How does this JavaScript closure-function reuse an object without a global variable?

Question

I decided to make one step forward on trying to understand Javascript and read again Javascript: The Good Parts. And here comes the first doubt:

Let's say I want to avoid using the global variables because they are evil, and so I have the following:

var digit_name = function(n) {
 var names = ['zero','one','two','three'];
 return names[n];
}

D.Crockford claims that this is slow because everytime the function gets called, a new instantiation of names is done. So, then he moves to the closure solution by doing this:

var digit_name = function () {
  var names = ['zero', 'one', 'two', 'three'];
  return function (n) {
    return names[n];
  }
}();

This makes the names variable stored in memory and therefore it doesn't get instantiated every time we call digit_name.

I want to know why? When we call digit_name, why is the first line being "ignored"? What am I missing? What is really happening here?

I have based this example not just in the book, but on this video (minute 26)

(if someone thinks of a better title, please suggest as appropriate...)

Answer 1

This is not an answer but a clarification in case the given examples still seem confusing.

First, lets clarify. digit_name is not the first function you see in the code. That function is just created to return another function (yes, you can return functions just like you can return numbers or strings or objects, in fact functions are objects):

var digit_name = (
    function () { // <------------------- digit name is not this function

        var names = ['zero', 'one', 'two', 'three'];

        return function (n) { // <------- digit name is really this function
            return names[n];
        }
    }
)();

To simplify the example and illustrate just the idea of closures rather than mix it up with things like self calling functions (which you might not be familiar with yet) you can re-write the code like this:

function digit_name_maker () {
    var names = ['zero', 'one', 'two', 'three'];

    return function (n) {
        return names[n];
    }
}

var digit_name = digit_name_maker(); // digit_name is now a function

What you should note is how even though the names array is defined in the digit_name_maker function it is still available in the digit_name function. Basically both functions share this array. That basically is what closures are: variables shared between functions. I like to think of it as a kind of private global variable - it feels like globals in that all the functions have shared access to it but code outside of the closure can't see it.

Answer 2

I'm sure you meant to make your second example function an immediate executing (i.e., self-invoking) function, like this:

var digit_name = (function () {
  var names = ['zero', 'one', 'two', 'three'];
  return function (n) {
    return names[n];
  }
})();

The distinction involves scope chain with closures. Functions in JavaScript have scope in that they will look up into parent functions for variables that are not declared within the function itself.

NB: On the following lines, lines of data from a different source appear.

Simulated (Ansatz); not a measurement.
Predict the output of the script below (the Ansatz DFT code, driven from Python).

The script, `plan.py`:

When you declare a function inside of a function in JavaScript, that creates a closure. A closure delineates a level of scope.

In the second example, digit_name is set equal to a self-invoked function. That self-invoked function declares the names array and returns an anonymous function.

digit_name thus becomes:

function (n) {
  //'names' is available inside this function because 'names' is 
  //declared outside of this function, one level up the scope chain
  return names[n];
}

From your original example, you can see that names is declared one up level up the scope chain from the returned anonymous function (which is now digit_name). When that anonymous function needs names, it travels up the scope chain until it finds the variable declared--in this case, names is found one level up the scope chain.

Regarding efficiency:

The second example is more efficient because names is only declared once--when the self-invoking function fires (i.e., var digit_name = (function() { ... })(); ). When digit_names is called, it will look up the scope chain until it finds names.

In your first example, names gets declared every time digit_names is called, so it is less efficient.

Graphical example:

The example you've provided from Douglas Crockford is a pretty tough example to start out with when learning how closures and scope chains work--a lot of stuff packed into a tiny amount of code. I'd recommend taking a look at a visual explanation of closures, like this one: http://www.bennadel.com/blog/1482-A-Graphical-Explanation-Of-Javascript-Closures-In-A-jQuery-Context.htm

Answer 3

Simply put, the issue with the first code is that it creates an array upon each call and returns a value from it. It's an overhead due to the fact that you are creating an array everytime you call.

In the second code, it creates a closure that declares only a single array and returns a function that returns a value from that array. Basically, digit_name now carries it's own array instead of making one every call. Your function gets from an existing array from the closure.

---

On the other hand, closures, if not used properly can and will eat up memory. Closures are usually used to protect inner code from the outer scopes, and usually, implemented with limited access from the outside.

Objects don't get destroyed by the GC unless all references to them are "nulled". In the case of closures, if you can't get in them to kill those inner references, then the objects will not be destroyed by the GC and forever will eat memory.